Around 20 girls from eight African countries will hope to press their claims to a lucrative career in the United States at a training camp in Dakar this weekend as part of the ‘NBA Academy’ initiative.
The players, all aged at least 17, will be put through their paces by WNBA veterans Ruth Riley (a two-time WNBA champion and 2004 Olympic Games gold medallist in Athens), Jennifer Azzi (a 1996 Olympic champion) as well as African stars Hamchetou Maiga-Ba (Mali), Astou Ndiaye (Senegal) and Clarisse Machanguana (Mozambique).
“It’s really just a lot of hard work. You have to work every day. Basketball is a game of repetition so you can’t, like, slack. There is no slacking,” said Bineta Diatta, a Senegalese teenager who has already developed an American speech pattern.
Similar NBA Academy camps are being staged in Australia, China and India before the end of the year.
“I’ve seen the progress of basketball here, especially for the young ladies,” said Riley.
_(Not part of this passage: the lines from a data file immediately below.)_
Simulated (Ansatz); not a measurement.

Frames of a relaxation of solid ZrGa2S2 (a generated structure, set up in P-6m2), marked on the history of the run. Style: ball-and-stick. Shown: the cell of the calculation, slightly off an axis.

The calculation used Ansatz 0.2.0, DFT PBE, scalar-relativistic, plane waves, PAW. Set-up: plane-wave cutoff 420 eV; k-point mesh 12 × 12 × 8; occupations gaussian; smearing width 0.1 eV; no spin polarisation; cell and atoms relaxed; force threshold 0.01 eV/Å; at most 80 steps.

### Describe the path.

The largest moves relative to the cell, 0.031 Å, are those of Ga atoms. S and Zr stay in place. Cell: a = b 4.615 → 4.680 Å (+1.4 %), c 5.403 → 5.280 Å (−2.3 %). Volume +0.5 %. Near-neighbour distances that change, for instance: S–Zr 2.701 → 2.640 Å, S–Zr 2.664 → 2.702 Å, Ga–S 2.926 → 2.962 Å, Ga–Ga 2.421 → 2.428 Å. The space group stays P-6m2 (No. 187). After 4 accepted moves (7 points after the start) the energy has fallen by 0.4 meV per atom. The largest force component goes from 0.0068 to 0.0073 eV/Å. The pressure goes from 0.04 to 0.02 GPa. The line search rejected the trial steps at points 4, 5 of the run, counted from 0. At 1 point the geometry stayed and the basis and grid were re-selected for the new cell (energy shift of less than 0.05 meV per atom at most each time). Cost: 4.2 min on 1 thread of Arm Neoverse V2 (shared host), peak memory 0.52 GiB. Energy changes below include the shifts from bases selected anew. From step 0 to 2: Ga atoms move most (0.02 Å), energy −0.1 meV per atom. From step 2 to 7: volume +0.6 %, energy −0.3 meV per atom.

“I mean they are just now given this opportunity to play a sport, and when you watch them, they are hungry to learn. They love the fact that we’re here, that we believe in them. We want them to leave the court not only with basketball knowledge but to understand that it’s a pathway for their education, for a better life.”
International body FIBA and the NBA have staged 53 Basketball Without Borders camps in 33 cities across 27 countries on six continents since 2001 and more than 50 former attendees have been drafted into the NBA or signed as free agents with teams in the North American league.